Milk, in fact, is like crude oil. It goes into refineries and emerges in the form of products that are traded around the globe. The prices for these commodities can boom or crash because of political and economic storms on faraway continents.
Over the past few years, there have been storms a-plenty. Jerry Cessna, the milk expert at the USDA's Economic Research Service, ticks off some of them.
Two years ago, China was gobbling up milk powder, driving prices to all-time highs. Then the economy slowed, and Chinese buyers disappeared.
Russia used to buy a lot of European cheese. But after Western countries punished Russia with economic sanctions in 2014, it struck back with a ban on Western cheese. That left millions of pounds of dairy products looking for new buyers.
Meanwhile, the European Union decided to abolish a quota system that once regulated the amount of milk its dairy farmers could produce. The result was that farmers raced to produce more milk, especially in Ireland and the Netherlands, and the global glut of milk got even worse.
"It's a global phenomenon," Cessna says. All over the world, dairy farmers are suffering. Some are going out of business or asking governments to rescue them.
Last week, 60 members of Congress, mainly from big dairy states, asked the U.S. Department of Agriculture to step in. Their letter didn't say exactly what form that help should take; Drennan said that the USDA could buy more milk products to ease the oversupply and support prices.
The crisis doesn't affect all milk producers in the same way, however. Some may give up, but that leaves the survivors in a stronger position when prices recover. Historically, this process has driven the consolidation of farming into fewer and ever-larger operations.
Jed Stockton, a spokesman for one of the largest dairy operations in the country, Fair Oaks Farms of Indiana, wrote in an email to The Salt that "we have changed very little" as a result of low milk prices. "We are low-cost producers and by continuing our efficiencies we are able to weather the storm."

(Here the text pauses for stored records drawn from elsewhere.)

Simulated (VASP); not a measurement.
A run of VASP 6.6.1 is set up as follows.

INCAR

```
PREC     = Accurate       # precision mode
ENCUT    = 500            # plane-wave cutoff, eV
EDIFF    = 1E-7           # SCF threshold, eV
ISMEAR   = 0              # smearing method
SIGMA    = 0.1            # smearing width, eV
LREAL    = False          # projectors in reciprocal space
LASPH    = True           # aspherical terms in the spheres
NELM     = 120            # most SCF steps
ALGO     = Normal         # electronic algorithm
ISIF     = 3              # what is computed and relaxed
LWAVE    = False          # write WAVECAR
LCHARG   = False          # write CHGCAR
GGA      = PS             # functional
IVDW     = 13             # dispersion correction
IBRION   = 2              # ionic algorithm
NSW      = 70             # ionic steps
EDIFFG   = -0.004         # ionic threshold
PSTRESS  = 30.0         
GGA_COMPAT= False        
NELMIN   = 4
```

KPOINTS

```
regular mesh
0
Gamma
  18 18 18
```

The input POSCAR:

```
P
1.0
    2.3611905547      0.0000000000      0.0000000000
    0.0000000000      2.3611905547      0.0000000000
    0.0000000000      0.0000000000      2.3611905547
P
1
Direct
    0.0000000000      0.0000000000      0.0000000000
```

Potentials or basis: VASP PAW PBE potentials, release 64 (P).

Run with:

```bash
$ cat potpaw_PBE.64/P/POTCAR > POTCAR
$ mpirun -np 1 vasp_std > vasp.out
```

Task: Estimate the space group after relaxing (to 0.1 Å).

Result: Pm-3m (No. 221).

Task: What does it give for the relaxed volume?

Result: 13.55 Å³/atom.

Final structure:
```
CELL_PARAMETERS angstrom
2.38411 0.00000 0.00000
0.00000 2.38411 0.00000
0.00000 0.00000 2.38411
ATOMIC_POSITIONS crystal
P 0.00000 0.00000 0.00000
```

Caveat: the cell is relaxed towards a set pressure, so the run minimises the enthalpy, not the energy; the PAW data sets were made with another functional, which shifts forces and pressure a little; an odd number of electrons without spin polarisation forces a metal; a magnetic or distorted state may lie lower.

Dairy farmers do have the option of enrolling in a new, government-backed program that acts as an insurance policy against losses. Farmers pay premiums to participate, and they can get payouts either when milk prices fall or feed costs rise. This week, the USDA announced payments of $11.2 million to dairy farmers.
According to Cessna, there are signs that the crisis may be easing. New Zealand, the world's biggest exporter of milk products, has cut its production. And just in the past few weeks, the milk price did move up slightly.